Trump, with his white supremacist co-conspirator Sessions, are endeavoring to bury all of this with "law and order" policies rooted in racist narratives that appeal to Trump's voter base, who don't want to hear anything contradictory to their firmly held belief that all police officers are heroes whose lives are constantly at risk because of violent swarthy thugs.

This was not Hillary Clinton's view. To the absolute contrary, she proposed that the federal government had an obligation to work with police forces to address overt racism, implicit bias, and woefully insufficient training on interacting with people with mental illness. Which she made clear many times along the campaign trail and during the first presidential debate:

LESTER HOLT: Secretary Clinton, last week, you said we've got to do everything possible to improve policing, to go right at implicit bias. Do you believe that police are implicitly biased against black people?
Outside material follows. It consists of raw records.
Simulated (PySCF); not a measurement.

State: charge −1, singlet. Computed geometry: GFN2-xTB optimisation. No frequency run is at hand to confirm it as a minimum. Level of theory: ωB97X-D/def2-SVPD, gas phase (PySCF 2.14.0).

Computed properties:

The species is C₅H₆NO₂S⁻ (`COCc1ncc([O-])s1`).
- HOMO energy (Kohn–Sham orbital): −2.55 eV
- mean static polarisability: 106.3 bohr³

HILLARY CLINTON: Lester, I think implicit bias is a problem for everyone, not just police. I think, unfortunately, too many of us in our great country jump to conclusions about each other. And therefore, I think we need all of us to be asking hard questions about, you know, why am I feeling this way? But when it comes to policing, since it can have literally fatal consequences, I have said, in my first budget, we would put money into that budget to help us deal with implicit bias by retraining a lot of our police officers.

I've met with a group of very distinguished, experienced police chiefs a few weeks ago. They admit it's an issue. They've got a lot of concerns. Mental health is one of the biggest concerns, because now police are having to handle a lot of really difficult mental health problems on the street. They want support, they want more training, they want more assistance. And I think the federal government could be in a position where we would offer and provide that.
People will die because of Trump's indifference to these issues. I have no inclination to get over that.

2. [CN: Misogyny] Laura Bassett at the Huffington Post: Donald Trump Defunds Global Maternal Health Organization.
Days after Melania Trump presented courage awards to 13 women working for gender equity around the globe, [Donald] Trump's administration halted all U.S. grants to the United Nations Population Fund, an international humanitarian aid organization that provides reproductive health care and works to end child marriage and female genital cutting in more than 150 countries.

The State Department invoked the 1985 Kemp-Kasten Amendment, which he said will ensure that "U.S. taxpayer dollars do not fund organizations or programs that support or participate in the management of a program of coercive abortion or involuntary sterilization." President George W. Bush used the same policy to defund the UNFPA from 2002 to 2008, arguing that the organization's presence in China constituted participation in the country's "one child" coercive family planning policy.

The UNFPA does not provide or promote abortions. The organization works in China to make reproductive health program voluntary and rights-based and has advocated against the country's one-child policy. The Trump administration did not explain exactly how it determined that the UNFPA violated any U.S. law.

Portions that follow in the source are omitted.